The Kapolei-based alternative-energy technology developer said subsidiary Hoku Materials Inc. has revised its original polysilicon supply agreement with Suntech, signed in June, which was adjustable to seven years.
Suntech will pay $678 million during the 10-year term, plus amounts payable for excess shipments that may be delivered next year from Hoku's planned Pocatello, Idaho, plant. Suntech also agreed to extend the date to December 31 from May 31 when either company may end the agreement if Hoku is unable to complete financing for the plant, and to reduce the plant financing milestone to $75 million. Hoku already extended the financing deadline with Suntech in February.
Isle TV takes regional honors
All four network-affiliated Hawaii television stations won trophies at the 37th Annual Northern California Area Emmy Awards on Saturday, with
KGMB and
KHNL winning the two biggest awards.
Competing against network-owned and local stations in large, medium and small markets, KGMB was awarded for Station Excellence and KHNL was awarded for News Excellence.
KGMB was the biggest local winner, taking home three additional regional Emmys for Best Evening Newscast in a medium market for its 10 p.m. news; the "June Jones Show: Perfect in Paradise," and for "Lantern Floating Hawaii" a live co-production of KGMB and Shinnyo-en.
KITV's Justin Fujioka was awarded for his weather anchoring and KHON reporter Marisa Yamane was awarded for her story, "Obesity Battle Prompts School Changes."
Sprint Nextel loses more than 1M subscribers
KANSAS CITY, Mo. » Wireless carrier
Sprint Nextel Corp. said yesterday it had a larger first-quarter deficit as revenue fell, it lost more than a million subscribers and it absorbed charges for severance and other costs.

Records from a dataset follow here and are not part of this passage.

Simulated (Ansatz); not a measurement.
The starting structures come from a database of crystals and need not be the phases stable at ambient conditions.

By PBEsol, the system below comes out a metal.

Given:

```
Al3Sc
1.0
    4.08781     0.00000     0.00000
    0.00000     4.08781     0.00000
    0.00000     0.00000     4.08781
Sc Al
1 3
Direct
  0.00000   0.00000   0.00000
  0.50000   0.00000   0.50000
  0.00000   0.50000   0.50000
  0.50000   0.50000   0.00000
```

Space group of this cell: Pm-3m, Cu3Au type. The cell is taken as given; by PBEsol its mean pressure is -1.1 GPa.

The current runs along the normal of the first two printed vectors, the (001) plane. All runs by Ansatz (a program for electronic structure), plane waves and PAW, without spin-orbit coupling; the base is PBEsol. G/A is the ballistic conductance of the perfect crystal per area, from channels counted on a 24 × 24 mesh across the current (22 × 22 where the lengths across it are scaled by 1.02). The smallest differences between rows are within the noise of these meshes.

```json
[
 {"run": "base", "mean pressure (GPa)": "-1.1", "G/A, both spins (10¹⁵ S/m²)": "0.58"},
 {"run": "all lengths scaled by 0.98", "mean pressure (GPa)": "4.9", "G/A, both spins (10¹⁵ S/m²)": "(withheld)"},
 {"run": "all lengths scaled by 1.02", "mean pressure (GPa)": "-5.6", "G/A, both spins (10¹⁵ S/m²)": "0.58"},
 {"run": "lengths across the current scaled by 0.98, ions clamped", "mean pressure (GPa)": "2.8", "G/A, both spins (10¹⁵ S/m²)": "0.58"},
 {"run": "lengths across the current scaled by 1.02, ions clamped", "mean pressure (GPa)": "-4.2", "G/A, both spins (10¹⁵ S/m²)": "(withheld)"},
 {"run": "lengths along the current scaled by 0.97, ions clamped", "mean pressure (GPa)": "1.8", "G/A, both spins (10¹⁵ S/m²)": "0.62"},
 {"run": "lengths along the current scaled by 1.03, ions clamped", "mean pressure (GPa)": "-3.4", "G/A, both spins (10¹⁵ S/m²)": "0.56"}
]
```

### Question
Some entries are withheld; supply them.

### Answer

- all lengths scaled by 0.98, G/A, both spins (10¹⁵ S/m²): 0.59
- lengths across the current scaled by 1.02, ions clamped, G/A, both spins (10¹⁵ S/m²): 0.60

Overland Park, Kan.-based Sprint said its loss totaled $505 million, or 18 cents per share, in the three months ended March 31 compared with a loss of $211 million, or 7 per share, during the first quarter of last year. Revenue fell 7.5 percent to $9.3 billion from $10.1 billion a year earlier.
Sprint, which has struggled since buying Nextel Communications Inc. in 2005, said its total subscriber base fell by 1.09 million to 52.8 million, including the loss of 1.07 million post-paid customers who pay a monthly bill.